Legendary Mentor Award: Joyce and Bob Packard

November 1, 2014
Joyce and Bob Packard

Awarded to individuals for outstanding teaching and mentorship that characterizes the Baylor experience

From guiding children, high school and college students to teaching television audiences and Sunday School classes at Columbus Ave. Baptist Church, Bob and Joyce Hornaday Packard of Waco have worked as a team to touch the lives of tens of thousands of young people both locally and around the world. The couple built a 60-year marriage, spending more than three-quarters of that time living and working on Baylor’s campus. They believe mentoring is two people learning from each other.

“Bob and I learn from every person with whom we come in contact,” says Joyce, a native of Fordyce, Ark. “Mentoring, to me, is a two-way street. Working in tourism in Waco today, very seldom do I give a tour or open up a historic home without learning a great deal from the person visiting.”

They owe their first date in 1953 to a blind date arranged, quite fittingly, by some of their Baylor students. It was shortly before the infamous Waco tornado. Bob jokes that they always had a “whirlwind romance” from the beginning, when he quickly asked Joyce for “one thousand more dates.”

They were married in Alexander Hall with Baylor President W.R. White presiding. The Packards teamed up to make Christmas decorations for several dormitories; they note that Bob, who still makes holiday wreaths for charity as a hobby, constructed a decoration showing Santa Claus on a rocket going to the moon. Their teamwork continued with such efforts as serving together in 1970 on a Foreign Missions Board team to visit colleges and universities in Asia in preparation for the Greater Asian Evangelistic Crusades.

Joyce’s volunteer activities have included the Waco Welcome Corps, Waco Convention and Visitors Bureau, Baylor Round Table, Baylor President’s Scholarship Initiative, Leadership Waco and Historic Waco Foundation, among others. Her time at Baylor has included serving two years as assistant dean of women and dean of women living in Alexander Hall. She was also a counselor at Waco’s Richfield High School for 23 years.

“Bob and I have been blessed beyond measure, and we just hope that we have been able to give back a part of what’s been given to us. Working with young people is a real privilege,” she says. “‘Giving is the basis of living,’ my mother used to tell me, ‘if you can’t do something for somebody every day, then it’s a lost day.’”
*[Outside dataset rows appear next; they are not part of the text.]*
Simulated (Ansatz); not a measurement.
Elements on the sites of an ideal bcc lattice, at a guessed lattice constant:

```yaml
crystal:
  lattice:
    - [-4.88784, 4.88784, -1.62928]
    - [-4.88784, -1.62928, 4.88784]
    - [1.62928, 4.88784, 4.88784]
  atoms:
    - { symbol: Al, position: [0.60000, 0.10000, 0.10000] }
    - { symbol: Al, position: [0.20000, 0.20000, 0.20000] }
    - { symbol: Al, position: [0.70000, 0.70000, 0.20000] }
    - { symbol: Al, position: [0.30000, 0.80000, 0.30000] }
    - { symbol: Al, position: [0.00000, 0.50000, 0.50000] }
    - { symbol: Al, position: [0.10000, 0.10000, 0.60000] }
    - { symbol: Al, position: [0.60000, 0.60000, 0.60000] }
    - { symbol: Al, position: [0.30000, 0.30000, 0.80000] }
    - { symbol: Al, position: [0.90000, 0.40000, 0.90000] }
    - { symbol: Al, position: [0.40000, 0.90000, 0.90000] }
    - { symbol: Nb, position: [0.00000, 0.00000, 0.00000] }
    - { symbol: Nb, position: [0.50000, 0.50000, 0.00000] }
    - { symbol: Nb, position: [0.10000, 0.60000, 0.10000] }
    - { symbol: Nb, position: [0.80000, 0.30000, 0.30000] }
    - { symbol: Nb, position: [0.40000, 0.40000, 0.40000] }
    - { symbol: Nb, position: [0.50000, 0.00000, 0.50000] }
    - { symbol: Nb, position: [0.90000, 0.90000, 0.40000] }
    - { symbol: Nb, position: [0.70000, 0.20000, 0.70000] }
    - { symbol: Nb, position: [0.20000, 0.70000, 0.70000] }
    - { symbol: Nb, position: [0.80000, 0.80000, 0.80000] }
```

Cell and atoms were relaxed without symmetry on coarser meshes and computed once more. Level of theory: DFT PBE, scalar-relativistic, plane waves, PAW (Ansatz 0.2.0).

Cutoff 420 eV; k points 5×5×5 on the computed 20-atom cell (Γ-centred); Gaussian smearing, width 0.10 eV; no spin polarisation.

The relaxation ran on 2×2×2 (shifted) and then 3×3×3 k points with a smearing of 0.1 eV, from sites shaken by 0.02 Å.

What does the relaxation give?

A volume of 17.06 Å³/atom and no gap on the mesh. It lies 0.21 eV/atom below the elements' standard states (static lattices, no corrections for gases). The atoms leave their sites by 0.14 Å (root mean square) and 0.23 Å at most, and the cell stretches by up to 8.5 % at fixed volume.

Bob Packard, a Temple, Texas, native, served in the military during World War II with stints in the Combat Engineers, Signal Corps and Intelligence. He earned three degrees at the University of Texas before joining the Baylor faculty in 1952.

The Baylor professor emeritus of physics and Master Teacher is known and recognized for his physics knowledge. He assisted the government of Indonesia in revamping its university physics program, and served as a visiting professor in numerous schools in Asia, as well as the University of Idaho, University of California, Columbia University and other institutions closer to home. He turned down many permanent employment opportunities in education and government to stay in Waco.

Beloved for his playful, engaging personality, Bob sometimes made use of a borrowed artificial eye “to keep an eye on students in class” and joked that he had a termite-filled wooden leg—one that would leave a tiny trail of sawdust as he walked.

Bob hosted a Waco television show called Atomic Age Physics, sponsored a televised academic challenge program, and also taught often at Paul Quinn College (formerly in Waco). He received a number of Baylor and national teaching awards, including Baylor’s Collins Outstanding Professor Award. In 2004, former students, alumni, family and friends of the Packards established an endowed scholarship in their honor.

Outside the classroom, he sponsored student organizations such as Taurus, Circle K and Kappa Omega Tau, which he helped design their award-winning Sing acts. He also served on Baylor’s Athletic Council for years and taught Sunday School classes at Columbus Avenue Baptist Church for decades.

Bob, now 90, formally retired from Baylor in 2002 following 50 years on the Baylor faculty. He returned to teach one class in 2009, and students scrambled to sign up for one last course with the Baylor legend.

Asked to note any differences in Baylor students from his first class to his last one, he says the students are, in spirit, the same—they still have a giving attitude.

“Baylor brings out in students the desire to help others,” he says. “Baylor students are outgoing, they are concerned, and they will volunteer. They are exactly what you would expect from a student.”

Bob says the epitome of that volunteer spirit was when some students asked him to sponsor a new campus organization, the nation’s first collegiate group for Habitat for Humanity.

In retirement, the Packards continue to be active in Waco serving as volunteers for various boards and committees. The couple has an exceptional fondness for the young visitors to Baylor’s Mayborn Museum, where they helped raise funds for its construction and still volunteer most Friday afternoons.

“Taking your children to the Mayborn Museum is absolutely the best education they can have. It’s five things in one, and each has a history on the campus,” says Bob, who loves that the museum is free to visitors on the first Sunday of each month, benefitting children who otherwise would not be able to enjoy it.

“The children are getting hands-on experience, and it never gets old because the activities are so varied,” he says.

Bob particularly enjoys catching up with former students who bring their children to the museum.

“I’m so happy because they teach their kids to come hug my neck,” he says.

The Packards often are asked for the secret to their successful marriage. Their response is, “Let God be your strength and comfort as you start each day. Expect something wonderful to happen and it will. Labor in God’s vineyard and you will be blessed with harvest beyond your wildest dreams.”

In their living room, Joyce keeps a Bible given to her by a former student in 1975. Its margins are filled with notes, prayers and sayings from their Baylor family.

“My favorite one is, ‘Keep alive in us, oh Lord, the beauties of the world, the joys of friendship, and the wonders of Your grace. Each day that we live, shape our lives so that we will be a blessing to our fellow man,’’’ Joyce says. “Our lives and most of our activities have been spent primarily at Baylor and in Waco. Having the chance to be involved with both has been a real blessing, and we hope that we can continue to be of service.”